What did the Attorney-General do? He took refuge in the language of the lawyer and said, "It is only a little one"—de minimis non curat lex. That may be good argument for a lawyer, but is it good argument in this House? In this House I always imagined in my sublime innocence that an Act of Parliament tried to do justice, and that in the forging of an Act of Parliament it was essential that no patent injustice should be allowed to go unprovided for. Here there is a patent injustice; you admit it, you acknowledge it; and therefore it cannot be seriously argued by the Government or put forward as an answer that it is only a little one, and that it is negligible. Above all that, I deny it is a little matter or that it is negligible, because my right hon. Friend below me tells me, and he has already told the House, that there are many cases of benefices where building leases have been granted and reversions will arise. Not sixty years bence—building leases have already been granted long ago, and may be falling in almost at once. Therefore we cannot put off the evil day, because these cases may be arising forthwith in Clapham, in St. Martin-in-the-Fields, at Sutton Cold-field, and elsewhere. There may be a score of them, and the matter cannot be left where it is. It is not for me to say "aye" or "no" whether my right hon. Friend has put his new Clause in a proper shape or in a shape which should be accepted by the Government; but I do say without any real fear of contradiction that the Government have got to provide some way out of the difficulty. They cannot let this matter go on, because there is a patent inadequacy and want of equity on the face of the Bill.
§ Mr. BALFOUR
I am sure the Government must feel that on this point they will have to make a concession, and I hold that view because they have not attempted to defend their Bill as it stands. They have told us that we ought to have brought this matter up on the Committee stage, and, of course, if they think we did not spend a sufficient time on the Committee stage, it is not for us to differ from that opinion. But it is the first time that 161 I have heard it expressed from the other side of the House. They have also told us that if there is anything wrong in the Bill subsequent legislation can put it right; it might have done hardship here and hardship there, and if that is true then the Government proposed to bring forward another Bill in which this evil which they cannot remedy now can be finally remedied. That is not the spirit, I venture to say, in which they should approach the very important Amendment of my right hon. Friend. Nor do I really think that it is an attitude which they mean to maintain. They have acknowledged that in the case of a person being a minister of religion having this kind of property while he is in a particular place and carrying on particular duties, that it is a case which requires special treatment, but they have only admitted it per incuriam with regard to one of their answers. But if you admit it with regard to one your whole case has gone, and you admit it in regard to all. I do not think the Government can pretend that they have any answer with regard to the cases put forward from this side of the House. They have only said the cases are few, but they have not said and cannot say that when these cases occur they are not ones of extreme hardship.

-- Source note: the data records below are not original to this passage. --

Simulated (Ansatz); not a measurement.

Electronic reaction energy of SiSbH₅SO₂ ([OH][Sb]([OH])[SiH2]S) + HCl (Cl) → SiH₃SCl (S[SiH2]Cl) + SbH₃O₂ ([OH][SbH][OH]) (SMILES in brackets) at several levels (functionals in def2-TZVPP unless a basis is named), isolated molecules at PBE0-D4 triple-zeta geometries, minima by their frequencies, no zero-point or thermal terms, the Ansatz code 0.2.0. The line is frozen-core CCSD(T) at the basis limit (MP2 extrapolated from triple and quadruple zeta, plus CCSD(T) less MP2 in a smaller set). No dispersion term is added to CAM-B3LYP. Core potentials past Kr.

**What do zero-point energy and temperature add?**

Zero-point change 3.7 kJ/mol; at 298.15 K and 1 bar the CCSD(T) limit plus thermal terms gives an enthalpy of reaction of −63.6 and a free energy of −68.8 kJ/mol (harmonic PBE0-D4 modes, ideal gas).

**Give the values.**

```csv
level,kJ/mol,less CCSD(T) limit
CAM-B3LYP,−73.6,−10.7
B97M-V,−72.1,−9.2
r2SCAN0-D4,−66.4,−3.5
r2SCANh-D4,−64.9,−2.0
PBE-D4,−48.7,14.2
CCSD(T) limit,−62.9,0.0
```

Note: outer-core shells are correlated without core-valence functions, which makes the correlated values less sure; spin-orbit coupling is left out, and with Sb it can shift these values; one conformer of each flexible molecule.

It is not a case of a man paying a little more than he ought to pay, but it is a case of ruining him, and I ask the Government whether they do not think that the whole of this legislation will be brought into greater discredit than it is likely to be if such cases occur? Take beneficed persons enjoying, as many of them do, very small and inadequate incomes on which they are bringing up their families and giving them an education and, it may be, making great sacrifices in order to give them a perfect education, and perhaps a university education. Suddenly the Government or the Inland Revenue come down upon one of these incumbents and say, "Although you do not get any benefit whatever—not a shilling of benefit—from the sudden change which has taken place in the value of minerals under your land, you have got to pay a lump sum to the Government at once." The man says, "I have no money to pay with. I have a small annual income which lasts as long as I am incumbent of this parish. I have no permanent interest, my family has no permanent interest in the value of the glebe; I have no resources of my own from which I can pay this sudden demand in regard to which the tax is levied." He will further say, "I under- 162 stand because the owner of the minerals gets a windfall, although I get no windfall, you want me to pay a lump sum, which I cannot give you on account of a windfall which I do not get." He has the choice of abandoning the education of his children, taking his son away from the university perhaps, or refusing to pay and becoming a passive resister.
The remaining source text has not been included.